I still hold Schumacher personally responsible for my mental breakdown following a screening of his abysmal "Batman and Robin".
When Jimmy Carter mentioned in the 1970's that he had sinned in his heart, little did he know that writer Larry Cohen and director Joel Schumacher would be listening and planning to turn the President's quandary into the moral barometer of their latest hack job.
I still hold Schumacher personally responsible for my mental breakdown following a screening of his abysmal "Batman and Robin". Now, whenever I hear the words "cod piece", I think of Schumacher and become positively apoplectic. Nobody should ever be forgiven for something that bad.
The ridiculous premise of "Phone Booth" is that a sniper has publicist Stu Shepard (Colin Farrell) pinned down in a phone booth. His problem with Shepard? Well, Stu is something of a player and he's sinned in his heart. Stu is trying to put the moves on a client, Pamela McFadden (Katie Holmes), though he's married to hottie Kelly (Radha Mitchell). How the sniper knows this, we have no idea. We're just supposed to buy it.

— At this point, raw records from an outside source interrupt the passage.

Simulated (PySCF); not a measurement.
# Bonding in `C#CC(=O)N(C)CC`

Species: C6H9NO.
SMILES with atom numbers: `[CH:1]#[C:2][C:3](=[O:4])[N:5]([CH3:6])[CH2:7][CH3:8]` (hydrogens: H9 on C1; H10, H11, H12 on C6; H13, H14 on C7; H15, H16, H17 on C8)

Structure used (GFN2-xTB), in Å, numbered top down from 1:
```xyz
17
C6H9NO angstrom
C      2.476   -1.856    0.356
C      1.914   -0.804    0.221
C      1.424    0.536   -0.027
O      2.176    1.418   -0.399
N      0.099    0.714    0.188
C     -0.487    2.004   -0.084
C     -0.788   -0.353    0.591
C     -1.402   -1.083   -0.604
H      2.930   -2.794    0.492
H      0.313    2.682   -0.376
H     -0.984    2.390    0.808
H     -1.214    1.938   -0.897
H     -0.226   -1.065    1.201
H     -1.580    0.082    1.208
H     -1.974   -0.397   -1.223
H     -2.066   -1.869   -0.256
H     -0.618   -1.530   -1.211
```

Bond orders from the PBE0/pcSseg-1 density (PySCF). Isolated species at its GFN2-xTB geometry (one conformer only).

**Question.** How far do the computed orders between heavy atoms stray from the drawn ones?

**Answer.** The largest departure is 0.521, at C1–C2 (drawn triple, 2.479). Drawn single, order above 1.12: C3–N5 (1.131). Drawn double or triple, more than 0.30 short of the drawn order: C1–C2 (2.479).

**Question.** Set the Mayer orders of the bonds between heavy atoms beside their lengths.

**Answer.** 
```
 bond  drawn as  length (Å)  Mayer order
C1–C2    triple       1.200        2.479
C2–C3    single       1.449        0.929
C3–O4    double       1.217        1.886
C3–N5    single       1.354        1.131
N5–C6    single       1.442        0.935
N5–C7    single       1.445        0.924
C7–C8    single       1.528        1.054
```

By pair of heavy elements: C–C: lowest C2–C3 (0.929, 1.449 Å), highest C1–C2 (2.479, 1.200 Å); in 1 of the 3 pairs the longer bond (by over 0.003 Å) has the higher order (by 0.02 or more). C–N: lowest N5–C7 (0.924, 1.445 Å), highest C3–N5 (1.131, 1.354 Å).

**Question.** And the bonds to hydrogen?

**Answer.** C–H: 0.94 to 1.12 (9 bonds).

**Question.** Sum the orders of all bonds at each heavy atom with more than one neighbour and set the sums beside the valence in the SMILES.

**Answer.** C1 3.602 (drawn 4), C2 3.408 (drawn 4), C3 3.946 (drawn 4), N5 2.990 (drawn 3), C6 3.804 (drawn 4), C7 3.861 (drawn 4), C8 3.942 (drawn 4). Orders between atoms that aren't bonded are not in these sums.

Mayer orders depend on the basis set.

So for about eighty minutes, the sniper tries to get Stu to come to grips with his real self and admit that he's scummy, kind of like a very warped version of Dr. Phil. If you can imagine Dr. Phil with a rifle, hidden behind a curtain, you basically have "Phone Booth". Capt. Ramey (Forest Whitaker) shows up on the scene and tries to figure out why this guy won't get off the phone. Meanwhile, Kelly and Pamela stand around pouting like girl scouts who came up a few boxes short on their sales quota.
"Phone Booth" may be short on time and space, but it's long on stupidity.